1. We know that God is in control of all things and that His will is always done.

The Bible states, “Our God is in heaven; he does whatever pleases him” (Psalm 115:3) and, “Whatever the LORD pleases, he does, in heaven and on earth, in the seas and all deeps” (Psalm 136:5). In talking about molding the hearts of man in Romans 9, God says He will show mercy to whomever He wills and will harden the heart of whomever He wills. He then asks who are we, as the creation, to question what He, the Creator, does? Some people struggle to understand how God’s will is always done when seeing the state of the world, but those two things are not at odds with one another. In Mere Christianity, C.S. Lewis explains, “Anyone who has ever been in authority knows how a thing can be in accordance with your will in one way and not in another.” He then gives example of a mother who tells her children that they must clean their rooms every night (her will), only to find each morning that they have failed to do so (against her will). Though she would rather the children be neat and tidy, she chooses to allow them to do as they please, anyway. In this instance, the mother’s will is ultimately done (her will that the children choose freely for themselves) even though at the same time the children act against her will (that they keep their rooms clean).

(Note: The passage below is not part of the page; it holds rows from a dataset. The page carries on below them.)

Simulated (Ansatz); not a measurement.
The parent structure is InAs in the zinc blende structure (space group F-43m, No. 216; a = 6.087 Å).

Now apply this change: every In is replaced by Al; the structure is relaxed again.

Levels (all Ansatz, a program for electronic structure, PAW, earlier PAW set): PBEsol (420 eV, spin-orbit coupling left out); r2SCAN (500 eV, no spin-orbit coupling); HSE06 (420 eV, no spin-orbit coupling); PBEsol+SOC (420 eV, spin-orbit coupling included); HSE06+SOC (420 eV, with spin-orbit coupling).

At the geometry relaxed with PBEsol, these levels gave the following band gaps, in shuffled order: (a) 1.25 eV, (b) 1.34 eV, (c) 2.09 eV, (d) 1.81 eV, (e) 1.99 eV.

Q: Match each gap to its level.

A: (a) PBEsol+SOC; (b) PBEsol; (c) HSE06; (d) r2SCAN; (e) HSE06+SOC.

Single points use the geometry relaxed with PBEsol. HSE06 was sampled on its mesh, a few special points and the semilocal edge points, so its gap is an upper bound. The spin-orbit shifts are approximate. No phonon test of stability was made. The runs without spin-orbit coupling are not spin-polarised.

2. We know God is always good.

The Bible states, “Every good gift and every perfect gift is from above, coming down from the Father of lights…” (James 1:17) and, “For the Lord God is a sun and shield; the Lord bestows favor and honor. No good thing does he withhold from those who walk uprightly” (Psalm 84:11). Furthermore, all of God’s purposes are for good—consider Paul’s exhortation to the Romans, “…we know that for those who love God all things work together for good, for those who are called according to his purpose” (Romans 8:28). In other words, what God sovereignly allows is always good, or always works for good, according to His purposes. This is a reason for great hope for those who love Him and have been called and chosen for His glory.


3. We look back at Isaiah 55:8-9 and conclude that God does all things as part of His will and according to His goodness.

God is sovereign and always good, and because His ways and thoughts are above ours, we can conclude that He does things all the time or allows things all the time that are beyond us to understand, but are still part of His will and in accordance with His goodness. Might He be allowing some of His children to get sick to cause them to trust Him more deeply? He might be. At the same time, might He be judging some who arrogantly rebel against Him in sinful disobedience? Again, He might be. Might He be giving the church an open door for evangelism during a national crisis? Of course, He might be. Do we KNOW He is doing each of these things? No, but we do know that whatever He is doing is for a perfect purpose, and we can trust Him as He does it. Perhaps the most important question we can ask ourselves is, “do we trust Him, even when we don’t understand Him?” I do not mean, do we trust Him to always change the circumstances to our favor, but do we trust Him to be perfectly good, even when our circumstances stay the same? If we do, then we can have peace, joy, and contentment regardless of what is unfolding around us. If we do not trust Him, our lives will be characterized by bitterness, confusion, and uncertainty.


My prayer for all of us today comes from Paul’s letter to the Romans:


“May the God of hope fill you with all joy and peace in believing, so that by the power of the Holy Spirit you may abound in hope.” (Romans 15:13)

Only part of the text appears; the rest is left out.